Re: [PATCH v6 00/11] DDW + Indirect Mapping

From: David Christensen
Date: Tue Aug 31 2021 - 16:39:54 EST




On 8/31/21 1:18 PM, Leonardo Brás wrote:
Hello David,

Sorry for the delay, I did not get your mail because I was not CC'd
in your reply (you sent the mail just to the mailing list).

Replies bellow:

On Mon, 2021-08-30 at 10:48 -0700, David Christensen wrote:
On 8/16/21 11:39 PM, Leonardo Bras wrote:
So far it's assumed possible to map the guest RAM 1:1 to the bus,
which
works with a small number of devices. SRIOV changes it as the user
can
configure hundreds VFs and since phyp preallocates TCEs and does not
allow IOMMU pages bigger than 64K, it has to limit the number of TCEs
per a PE to limit waste of physical pages.
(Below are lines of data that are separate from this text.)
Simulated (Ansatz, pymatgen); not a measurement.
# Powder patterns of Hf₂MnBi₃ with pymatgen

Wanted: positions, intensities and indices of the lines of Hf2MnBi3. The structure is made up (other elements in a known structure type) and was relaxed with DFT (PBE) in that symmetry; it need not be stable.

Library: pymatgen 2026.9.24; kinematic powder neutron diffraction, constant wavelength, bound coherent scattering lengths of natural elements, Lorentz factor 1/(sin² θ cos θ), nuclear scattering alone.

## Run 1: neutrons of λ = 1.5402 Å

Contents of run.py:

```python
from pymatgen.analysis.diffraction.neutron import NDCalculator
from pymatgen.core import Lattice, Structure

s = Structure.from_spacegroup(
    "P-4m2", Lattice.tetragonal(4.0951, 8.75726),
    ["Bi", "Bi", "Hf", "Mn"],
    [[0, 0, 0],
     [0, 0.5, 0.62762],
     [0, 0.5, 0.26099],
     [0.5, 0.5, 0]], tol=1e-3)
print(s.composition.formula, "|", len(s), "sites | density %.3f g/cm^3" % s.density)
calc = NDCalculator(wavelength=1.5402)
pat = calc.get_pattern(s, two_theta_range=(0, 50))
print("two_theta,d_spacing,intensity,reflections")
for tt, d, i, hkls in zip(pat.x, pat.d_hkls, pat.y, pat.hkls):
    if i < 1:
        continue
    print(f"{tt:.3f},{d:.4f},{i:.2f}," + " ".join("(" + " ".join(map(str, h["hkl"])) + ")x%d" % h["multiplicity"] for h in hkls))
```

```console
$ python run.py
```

As of today, if the assumed direct mapping is not possible, DDW
creation
is skipped and the default DMA window "ibm,dma-window" is used
instead.

Using the DDW instead of the default DMA window may allow to expand
the
amount of memory that can be DMA-mapped, given the number of pages
(TCEs)
may stay the same (or increase) and the default DMA window offers
only
4k-pages while DDW may offer larger pages (4k, 64k, 16M ...).

So if I'm reading this correctly, VFIO applications requiring hugepage
DMA mappings (e.g. 16M or 2GB) can be supported on an LPAR or DLPAR
after this change, is that correct?

Different DDW IOMMU page sizes were already supported in Linux (4k,
64k, 16M) for a while now, and the remaining page sizes in LoPAR were
enabled in the following patch:
http://patchwork.ozlabs.org/project/linuxppc-dev/patch/20210408201915.174217-1-leobras.c@xxxxxxxxx/
(commit 472724111f0f72042deb6a9dcee9578e5398a1a1)

The thing is there are two ways of using DMA:
- Direct DMA, mapping the whole memory space of the host, which
requires a lot of DMA space if the guest memory is huge. This already
supports DDW and allows using the bigger pagesizes.
This happens on device/bus probe.

- Indirect DMA with IOMMU, mapping memory regions on demand, and un-
mapping after use. This requires much less DMA space, but causes an
overhead because an hcall is necessary for mapping and un-mapping.
Before this series, Indirect DMA was only possible with the 'default
DMA window' which allows using only 4k pages.

This series allow Indirect DMA using DDW when available, which usually
means bigger pagesizes and more TCEs, and so more DMA space.

How is the mapping method selected? LPAR creation via the HMC, Linux kernel load parameter, or some other method?

The hcall overhead doesn't seem too worrisome when mapping 1GB pages so the Indirect DMA method might be best in my situation (DPDK).

Dave